Very Punny
Very Punny
Very Punny

A selection of jokes, puns, and riddles from Puniana, 1867.

Why was it a mistake to imagine that Robinson Crusoe's island was uninhabited? Because the very first thing he saw upon landing was a great swell a pitchin into a little cove one the shore.

Pray tell us, apropos of this amusing Crusoe-fiction, what piece of music the Romans, in the time of the early Christians, most enjoyed?
    A stab at martyr!

How do young ladies show their dislike to moustaches?
    By setting their faces against them!

Where is it that all women are equally beautiful?
    A sly friend promptly replies, “Why, in the dark, of course.”

Why are stars like an old barn?
    Because there are r, a, t, s, in both.
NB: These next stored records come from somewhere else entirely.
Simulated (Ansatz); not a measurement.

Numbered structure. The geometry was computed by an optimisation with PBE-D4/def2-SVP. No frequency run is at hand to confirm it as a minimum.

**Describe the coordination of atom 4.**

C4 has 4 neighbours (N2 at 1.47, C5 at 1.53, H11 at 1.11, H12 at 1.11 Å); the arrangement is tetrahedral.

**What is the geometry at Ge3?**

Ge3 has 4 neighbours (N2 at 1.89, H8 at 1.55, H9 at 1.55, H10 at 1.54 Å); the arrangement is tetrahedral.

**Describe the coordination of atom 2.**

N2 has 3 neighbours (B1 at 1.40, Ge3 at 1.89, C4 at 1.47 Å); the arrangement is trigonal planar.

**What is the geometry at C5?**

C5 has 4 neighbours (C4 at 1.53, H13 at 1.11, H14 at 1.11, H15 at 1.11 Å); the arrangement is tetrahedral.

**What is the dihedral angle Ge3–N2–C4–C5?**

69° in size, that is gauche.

Why is a watch-dog bigger by night than by day?
    Because he is let out at night, and taken in in the morning.

Why is a dog biting his own tail like a good manager?
    Because he makes both ends meet!

What's the difference between your foot and the first two words of the song in Lucrezia Borgia, 'Il segreto per esser felici'? Your foot begins witih great toe and ends with heel; the other begins with heel and ends with great toe.

When ought a man to look most carefully after his “better half?”
    When his next-door neighbour, or near neighbour, is “on the look-out for a wife!!”

If a man’s wife run away, when would be an appropriate, we say a most appropriate, occasion to pity him?
    When – she comes back again!

When is a blow from a lady welcome?
    When she strikes you agreeably!

When you give a lady a lock of your hair, what else does she receive from you at the same time?
    Why, a key to your feelings.

Why is a pretty girl like a locomotive engine?
    Because she sends off the sparks, transports the mails, has a train following her, and passes over the plain!

What is the difference between an accepted and a rejected lover?
    One kisses his missis, the other misses his kisses.

Why is a ship like a woman?
    Because she is often tender to a man-of-war; often running after a smack; often attached to a great bouy; and frequently making up to a pier!

Why is a very demure young lady like a steam-packet?
    Because she pays no attention to the swells that follow her.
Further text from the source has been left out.